A Public Company as a Challenger to a Private Monopoly: Providing Water to the Eternal City, 1865-1964

Résumé

Rome is an exception among European capital cities: the thousand-year-old capital of the Pope's State only became the capital of the Italian national kingdom in 1870 and then grew rapidly. The Eternal City benefited from the infrastructure of the Roman Empire, modernized under the last ruling Popes.

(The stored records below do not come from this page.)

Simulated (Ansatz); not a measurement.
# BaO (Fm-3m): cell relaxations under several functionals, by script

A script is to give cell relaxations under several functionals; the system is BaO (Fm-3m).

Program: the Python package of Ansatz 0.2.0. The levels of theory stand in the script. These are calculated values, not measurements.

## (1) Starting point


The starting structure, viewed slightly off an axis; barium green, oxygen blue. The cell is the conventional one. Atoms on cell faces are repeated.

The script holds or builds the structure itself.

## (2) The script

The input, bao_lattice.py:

Supplying water was not a major technical problem. After 1870, the municipality became a political refuge for Catholics against the Italian central government, seen as sacrilegious for having stolen the city from the Pope. Public service firms were also in the hands
of Catholics, who opposed Italian national projects for the new capital. In this paper, I follow the evolution of the relationships among the water supply firm, the urban space, and the local society during decades of struggle for control of public services. In a fast-growing city, with new settlements built year after year, financial, spatial, technical, and social choices were made in response to different stakes: financial profit, political profit, and administrative advantage against a rival administration. There were three major phases in the process expanding the provision of water: first, a private company was in charge; second, local authorities promoted a municipal company against the private company monopoly; and third, debates about municipalization.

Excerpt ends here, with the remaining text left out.